With the Elasticsearch open inference API, you can perform inference outside Elasticsearch using Hugging Face's Inference Endpoints. This allows you to use Hugging Face's scalable infrastructure including the ability to perform inference on GPUs and AI accelerators. The capability to use generated embeddings from Hugging Face was introduced as the first open inference API integration in Elasticsearch 8.11, and since then we’ve been hard at work and have updated it with more powerful features that allow you to get better results with less effort.

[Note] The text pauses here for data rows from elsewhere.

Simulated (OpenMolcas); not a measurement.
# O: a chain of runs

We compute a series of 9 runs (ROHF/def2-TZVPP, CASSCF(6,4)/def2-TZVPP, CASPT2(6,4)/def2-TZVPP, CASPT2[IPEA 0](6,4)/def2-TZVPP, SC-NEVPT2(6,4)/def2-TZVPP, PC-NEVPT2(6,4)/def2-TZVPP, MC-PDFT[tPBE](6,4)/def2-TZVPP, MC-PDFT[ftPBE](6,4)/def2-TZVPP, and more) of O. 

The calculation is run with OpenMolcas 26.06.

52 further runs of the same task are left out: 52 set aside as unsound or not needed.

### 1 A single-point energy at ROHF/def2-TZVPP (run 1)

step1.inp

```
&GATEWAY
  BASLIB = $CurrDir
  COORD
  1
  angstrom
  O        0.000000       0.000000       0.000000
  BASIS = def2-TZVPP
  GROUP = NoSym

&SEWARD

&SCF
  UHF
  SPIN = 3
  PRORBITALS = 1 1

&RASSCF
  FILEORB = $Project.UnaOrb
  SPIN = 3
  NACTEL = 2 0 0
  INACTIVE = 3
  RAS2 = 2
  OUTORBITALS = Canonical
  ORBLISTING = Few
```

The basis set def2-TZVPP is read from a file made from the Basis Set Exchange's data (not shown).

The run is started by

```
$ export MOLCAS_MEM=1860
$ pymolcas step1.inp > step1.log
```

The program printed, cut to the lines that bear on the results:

With the integration of the semantic_text field, documents are natively chunked and stored with their embeddings. All stored embeddings are compressed with scalar quantization by default in the Elasticsearch vector database. Retrieval of these embeddings with retrievers
, enables composability of search when using multiple models hosted on Hugging Face (or any other service accessible through the open inference API) enabling multiple types of embeddings within a single document. All these features add up to save developers time by not having to write custom logic, and enable them to build fun gen AI apps more quickly!
Disambiguation
This blog post uses the words "inference endpoint" in two different ways:
- Hugging Face's
Inference Endpoints service
, and - Elasticsearch's Open Inference API
inference endpoint objects
.
Hugging Face's Inference Endpoints service provides compute instances which run Hugging Face Transformers models, while Elasticsearch inference endpoint objects store configurations for Elasticsearch to access and use Hugging Face inference endpoints service.
What is the Elasticsearch open inference API?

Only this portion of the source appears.